Tropical colored birthday card
December 3, 2009 at 12:37 
While I love to make cards, I have difficulty making a card for a specific person. I prefer to keep a stash of handmade cards on hand and then select from that when a card occasion presents itself. When my daughter celebrated her 12th birthday two months ago, nothing in my collection quite suited her or seemed age appropriate. I also wanted an element of surprise. What to make?
Inspiration began with the color theme. When my daughter chose a paint color for her room last year, she selected a blazing lime green, which we accented with other strong citrus colors and turquoise blue. We call her room "Key West" because when you step into it, you've left the cozy sensibility of the rest of the house and entered a tropical zone. A budding graphic artist, she has a fondness for circles and incorporated them into her room and her art designs. I decided to follow her cue and do the same on her card.
I started with a sheet of watercolor paper. I stamped dotted circles in Versamark and heat-embossed them with clear embossing powder to create a resist. I then loaded a brush with blue and green acrylic paint and pulled the brush over the paper just once--no blending or go-overs because I wanted the white paper to peek through and add a visual spark and texture.
While my resist technique worked, it didn't have a strong graphic impact. Hmmm. What to do next? And what would be the focal point of the card?
I had a new stamp set from Stampin' Up that I had just purchased and had not used yet. I loved the mod flowers and thought my girl would too. They were also the perfect scale for the card. I selected a blue ink slightly darker than my blue paint and randomly stamped the flowers on the paper. I liked the effect, but it was subtle and the card would need something to give it some visual pop.
That's when I decided to re-ink my dotted circle stamp with black and create another layer. Now I was getting somewhere. I had planned to use the circular birthday stamp from Stampin Up as a design element but not as the card's focal point. However, I was now in love with my background paper and wanted it to have a starring, not a supporting, role in the card.
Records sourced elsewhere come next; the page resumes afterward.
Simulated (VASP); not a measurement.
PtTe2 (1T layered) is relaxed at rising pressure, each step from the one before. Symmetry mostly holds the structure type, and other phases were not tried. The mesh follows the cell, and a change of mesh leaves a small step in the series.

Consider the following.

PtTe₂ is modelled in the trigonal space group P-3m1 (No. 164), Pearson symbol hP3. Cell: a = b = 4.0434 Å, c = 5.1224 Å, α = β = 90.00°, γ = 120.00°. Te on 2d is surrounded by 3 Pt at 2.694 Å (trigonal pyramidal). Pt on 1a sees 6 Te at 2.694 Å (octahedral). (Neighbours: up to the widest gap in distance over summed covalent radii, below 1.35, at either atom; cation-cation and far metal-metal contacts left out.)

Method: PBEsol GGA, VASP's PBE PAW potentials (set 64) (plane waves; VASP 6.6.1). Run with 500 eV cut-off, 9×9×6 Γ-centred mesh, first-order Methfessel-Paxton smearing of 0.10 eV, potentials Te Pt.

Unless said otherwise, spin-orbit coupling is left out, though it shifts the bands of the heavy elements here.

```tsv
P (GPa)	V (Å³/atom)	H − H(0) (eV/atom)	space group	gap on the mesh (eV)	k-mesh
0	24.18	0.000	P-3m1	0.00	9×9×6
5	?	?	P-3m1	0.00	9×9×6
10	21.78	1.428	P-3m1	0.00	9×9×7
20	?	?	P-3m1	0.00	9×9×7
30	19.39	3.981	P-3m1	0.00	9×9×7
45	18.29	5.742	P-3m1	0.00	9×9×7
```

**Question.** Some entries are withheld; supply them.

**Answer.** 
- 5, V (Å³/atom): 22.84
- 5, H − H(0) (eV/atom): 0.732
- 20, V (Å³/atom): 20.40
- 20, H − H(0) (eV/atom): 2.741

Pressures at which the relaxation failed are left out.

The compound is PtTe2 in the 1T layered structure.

So I chose a lime green cardstock, heat-embossed the circular birthday greeting in black for maximum impact and texture and then punched it out with a circle punch. I framed it within a dot circle on my paper and glued it on. Voila! Well, not quite. I thought the card needed one more bit of visual interest and texture.
I tried layering a flower brad over the black flower but it didn't work. A rhinestone didn't suit the card's style or my daughter's taste. An orange brad was too jarring, a silver or blue brad too boring. The small yellow brad turned out to be just right. I cut the watercolor paper to size and mounted it on turquoise cardstock. The perfect card. My daughter adored it!